The problem is that Derby City Council has spent years and years not investing—it does that with many of its buildings—so it is now trying to say, “It will cost £190,000 in lost revenue, and we cannot afford this because of Government cuts.” However, this is actually about good housekeeping in Derby. The council claims that £2 million-worth of funding will be required to bring this market and the wholesale market up to scratch, but that is because it has not bothered to look after it for many, many years. That is a failure of Derby City Council’s local government strategy of downgrading everything and not spending money on proper investment and good housekeeping, but spending money on its pet projects.

I have received representations from farmers and from local people on this issue, and councillors feel very aggrieved that nothing was said before a week ago. Last night, the council voted to close the market without any more ado. The council is not only going to close it; it is going to demolish it and sell the site off for business units. I am not against business units, but we need a cattle market in the area. The problem we have with Derby City Council is that it wishes to ignore what the countryside is about, because it has only one farm within the city boundary and it does not care about farmers and what they are doing. This closure is a retrograde step, because Derby is the centre for many rural communities who come into Derby to bring their cattle. The auctioneers have been there for many years and this market is a centre of excellence—or it was until the council decided to close it. It does not have to close until next year, when the leases run out, so the council could have undertaken a better study in order to decide on its viability or whether there were alternatives and other people would be prepared to invest in it.

As I have said to the Deputy Leader of the House before, Derby City Council does not care about anybody outside its boundary. The council does not care that this is the centre for the farmers, it does not care about the welfare of the animals and it does not care about the people’s livelihoods that it is a affecting, because it says that this is nothing to do with Derby. The council is riding roughshod over these interests. The Government should be looking at this and saying, “You cannot just blame it on Government cuts.” That is what the council does, but this is not down to Government cuts; it is down to very bad housekeeping. I would like this House to examine this at some point in the future to stop councils riding roughshod over the will of the people.

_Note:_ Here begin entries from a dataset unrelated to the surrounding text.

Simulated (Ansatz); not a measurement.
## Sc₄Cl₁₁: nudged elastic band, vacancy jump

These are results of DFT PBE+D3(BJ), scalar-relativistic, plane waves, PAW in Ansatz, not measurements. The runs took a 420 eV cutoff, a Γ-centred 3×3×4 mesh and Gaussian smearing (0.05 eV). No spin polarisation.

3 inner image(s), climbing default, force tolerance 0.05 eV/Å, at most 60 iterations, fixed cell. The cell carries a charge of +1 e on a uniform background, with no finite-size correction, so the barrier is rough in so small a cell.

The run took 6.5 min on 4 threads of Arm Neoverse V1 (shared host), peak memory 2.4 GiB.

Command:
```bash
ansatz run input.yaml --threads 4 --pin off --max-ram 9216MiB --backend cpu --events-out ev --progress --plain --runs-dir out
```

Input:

Derby City Council does not do the same thing with other buildings. Buildings such as Allestree hall in my constituency have been going to rack and ruin for many years because the council has not invested in it. It has a golf course attached to it and the council could sell it off; it keeps promising to sell it off but it does nothing. The trouble is that when somebody eventually buys it and develops it, they will have to spend two, three, four or perhaps 10 times as much as they would have had to spend 10 years ago. Can we examine how we can make local authorities make good housekeeping decisions about the buildings they own, now and in the future?